The group, which now consists of a well-funded political branch and an issue advocacy arm, took off after the September 11 terrorist attacks, when it merged with a half-million email anti-war list launched by Eli Pariser, who became MoveOn’s executive director.
Though its aggressive ads occasionally backfire, MoveOn’s strength lies in its political giving and its activis liberal membership, which it regularly polls to determine which issues to pursue.
“Most lists end up dying after a while, especially when they start up off of one single cause,” said Kevin Thurman, a strategist for Bullseye Interactive Media who’s plotted online strategy for several Democratic campaigns and groups. “They keep finding new ways to activate people, keep them participating, and have managed to turn this list of people into a political organization that takes on a variety of issues from health care to everything on the planet and has become one of the most powerful organizations in the country.”

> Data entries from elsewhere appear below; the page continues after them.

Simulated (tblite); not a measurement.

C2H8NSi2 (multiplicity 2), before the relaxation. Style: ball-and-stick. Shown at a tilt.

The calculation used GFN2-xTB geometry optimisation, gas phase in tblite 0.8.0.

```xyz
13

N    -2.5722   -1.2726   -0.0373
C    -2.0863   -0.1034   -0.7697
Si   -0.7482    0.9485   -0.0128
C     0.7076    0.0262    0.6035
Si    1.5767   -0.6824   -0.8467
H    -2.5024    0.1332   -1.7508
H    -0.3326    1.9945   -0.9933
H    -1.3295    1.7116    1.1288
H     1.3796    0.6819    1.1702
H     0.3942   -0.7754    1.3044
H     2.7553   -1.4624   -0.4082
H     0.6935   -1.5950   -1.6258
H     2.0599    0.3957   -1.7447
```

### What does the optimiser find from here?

3.) Republican National Committee
By far the biggest list on the right, at about 12 million emails strong, the RNC’s list would rank higher, but it’s thought to be somewhat tainted because segments of it were obtained through outside list exchanges with John McCain’s presidential campaign and list purchases and rentals, including from conservative media outlets Human Events, Townhall, NewsMax and the Weekly Standard.
“That’s a con – it’s not entirely organic,” conceded Cyrus Krohn, who was the RNC’s eCampaign Director during the 2008 campaign until he resigned in March after new chairman Michael Steele took over.
Still, he noted, “size matters.”
“Just as an example, if your list is 10 million names large and you know that your open rate is going to be 2 percent, and you know that one half of one percent are going to donate an average of $25, you can pretty much create a formula that informs what your donations are going to be,” he said.
The RNC’s list “is not just large in aggregate, but there’s critical mass in key states and key regions of the country that can be very impactful when strategically harnessed,” he said, cautioning “if you have a large list, you have to be smart about how you utilize it.”
The RNC raised $428 million for the 2008 election cycle – $167 million more than the DNC.
4.) American Solutions for Winning the Future
Newt Gingrich’s non-profit, much like the Republican former House Speaker, has a knack for identifying and capitalizing on issues that resonate with the GOP base.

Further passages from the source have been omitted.